And jokes

War

*World War 2 going on and then stops.*

Me: "I guess you would say it was a gory-ious battle."

Wall

I prank called someone and I said, "Is there a Missis Wall there?" They said no. Is there a Mr. Wall there? They said no. Are there any Walls there? They said no. Then what's holding up your building?

Name

When I try to call my friend, I can't get through because my name is Lin Kon, and the operator keeps saying, "Yes, Mr. President."

Death

Mom: You can't die in the living room, David, so you can stop stabbing and shooting yourself.

David: I will surpass Kakarot!

Jordan: *dead on the living room floor*

Memes

Math

A letter to all Math:

Dear Math,

Grow up and solve your own problems!

2x6= DO IT YOURSELF!!!!

Food

I walked in a sushi bar, and the sushi chef looked very o-fish-all!

Leaf

Alright, I'm gonna make like a tree and leaf.

*****You have to leave right after you tell this joke.****

Difference

What’s the difference between 1000 used tires and 1000 used condoms?

One's a good year and one's a great year.

Wife

What's the difference between a man's wife and his dog?

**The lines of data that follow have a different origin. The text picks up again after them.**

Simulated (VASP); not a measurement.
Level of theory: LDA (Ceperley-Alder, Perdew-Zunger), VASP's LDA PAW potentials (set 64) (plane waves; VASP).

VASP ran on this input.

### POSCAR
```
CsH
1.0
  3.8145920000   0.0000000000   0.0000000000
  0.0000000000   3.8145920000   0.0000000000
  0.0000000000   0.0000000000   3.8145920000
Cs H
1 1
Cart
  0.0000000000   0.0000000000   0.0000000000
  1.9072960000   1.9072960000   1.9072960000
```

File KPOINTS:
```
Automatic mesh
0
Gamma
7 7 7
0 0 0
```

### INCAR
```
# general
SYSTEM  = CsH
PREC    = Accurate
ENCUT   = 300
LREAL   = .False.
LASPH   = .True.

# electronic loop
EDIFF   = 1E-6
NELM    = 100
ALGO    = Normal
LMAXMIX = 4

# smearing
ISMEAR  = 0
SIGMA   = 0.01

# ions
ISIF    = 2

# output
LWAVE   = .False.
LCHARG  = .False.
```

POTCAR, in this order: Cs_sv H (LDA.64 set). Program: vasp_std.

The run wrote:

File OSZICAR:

Lock them both in the trunk for three hours and see which is happy to see you when you open it.

Adoption

I asked my mom if I was adopted. She said no, "Why the fuck would I adopt you?" and I said "I'm gonna kill myself," and she also said, "Make sure you do it right this time."

Cheese

Someone cutting the cheese then farted.

Someone sees the cheese, and it smelled like crap (literally). He said, "Who cut the cheese?"

Color

So, I walked up to my grandma and I said, "What color would you be on a rainbow cupcake?" She just turned 61, ok, ok. So I'm like, "I got it, I got it, ok, ok." She's like: "Ok, what color?" I say: "Grey."

Difference

What's the difference between a Hippo and a Zippo?

One is gigantic, the other is just a little lighter.